Grapes grow on weighty grapevines that are trellised for additional support. Depending on personal taste, a grape trellis is made from pre-treated lumber, metal, PVS pipes along with other weather resistant material. Build an inexpensive grapevine trellis with wooden boards that lift growing vines off the ground so they receive maximum sunlight and air. Trellising grapes also ensures a healthy, succulent crop, and reduces the time it takes to harvest mature grapes. Provide each grapevine an individual trellis, and space multiple vines 8 feet apart.
Measure and mark a 3-foot height on one end of the 9-foot tall lumber with a marker. Extend the mark all around the lumber with a ruler, so it is straight. Repeat the procedure with the second 9-foot length.
Dig a 3-foot deep and 8-inch wide hole over your desired spot with a post-hole digger or shovel. Collect the soil in a wheelbarrow for later use. Tamp the base of the hole down so it is level and even. Measure a distance of 10 feet from this hole in a straight line, and dig an identical hole over the spot.
Pour concrete into a large bucket, and follow label directions for adding the appropriate amount of water. Mix well with a stick or hand trowel.
Stand each length of lumber vertically into a hole, with the 3-foot portion underground and the marked line at the same level as the surrounding soil. Pour concrete into each hole until 2/3 of the way, and allow it to dry thoroughly overnight.

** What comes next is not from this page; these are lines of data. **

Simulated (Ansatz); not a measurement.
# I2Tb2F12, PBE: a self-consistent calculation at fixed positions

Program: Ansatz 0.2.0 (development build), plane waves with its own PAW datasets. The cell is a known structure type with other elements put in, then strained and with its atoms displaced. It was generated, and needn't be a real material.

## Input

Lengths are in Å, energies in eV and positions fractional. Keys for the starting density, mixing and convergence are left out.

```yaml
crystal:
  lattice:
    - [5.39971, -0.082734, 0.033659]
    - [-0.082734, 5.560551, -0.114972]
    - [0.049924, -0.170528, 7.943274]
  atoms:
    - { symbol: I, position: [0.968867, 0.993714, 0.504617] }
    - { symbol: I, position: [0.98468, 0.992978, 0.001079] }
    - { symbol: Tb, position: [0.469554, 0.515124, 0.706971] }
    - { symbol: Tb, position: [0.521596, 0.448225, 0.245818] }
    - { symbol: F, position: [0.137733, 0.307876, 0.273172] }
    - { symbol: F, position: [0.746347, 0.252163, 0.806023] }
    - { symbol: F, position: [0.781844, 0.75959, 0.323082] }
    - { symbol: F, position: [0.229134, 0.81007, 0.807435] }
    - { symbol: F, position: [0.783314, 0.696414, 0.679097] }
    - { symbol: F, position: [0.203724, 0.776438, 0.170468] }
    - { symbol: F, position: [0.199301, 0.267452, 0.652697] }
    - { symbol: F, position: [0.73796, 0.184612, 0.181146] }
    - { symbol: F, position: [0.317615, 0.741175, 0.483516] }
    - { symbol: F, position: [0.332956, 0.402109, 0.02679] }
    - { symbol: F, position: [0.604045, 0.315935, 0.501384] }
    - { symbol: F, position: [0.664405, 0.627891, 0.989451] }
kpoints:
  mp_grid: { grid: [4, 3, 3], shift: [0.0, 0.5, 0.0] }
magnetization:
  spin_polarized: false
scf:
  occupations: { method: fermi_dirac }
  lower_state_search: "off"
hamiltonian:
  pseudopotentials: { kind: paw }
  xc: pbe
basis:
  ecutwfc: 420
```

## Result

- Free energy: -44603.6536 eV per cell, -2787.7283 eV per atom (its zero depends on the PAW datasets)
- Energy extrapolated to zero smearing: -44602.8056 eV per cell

Check the concrete next morning to ensure it is dry, and add soil from the wheelbarrow the remaining 1/3 of the way into each hole. Tamp the soil down with your fingers to remove air pockets and ensure it is in line with the surrounding soil.
Place a 12-foot long 2-x-4 horizontally 6-inches below the tops of the vertical posts. Have a friend help hold the other end of the pole. Although both vertical poles are spaced 10 feet apart, the 1-foot overhang on each side of the 12-foot lumber allows for added security. Drill it in place with wood screws.
Place another horizontal 12-foot long 2-x-4 under the previously installed length, and drill it to each vertical pole with wood screws. Repeat the procedure with two more lengths, each spaced a foot apart.
Hold a 10-foot long lumber against the top of the first vertical post, and drill it in place. Extend it diagonally so its lower end rests against the lower edge of the other vertical post. Drill it in place with wood screws. Hold the second identical length of lumber against the top of the second vertical post and drill it in place. Extend it diagonally so it forms an X-shape, and secure its base against the lower edge of the first pole.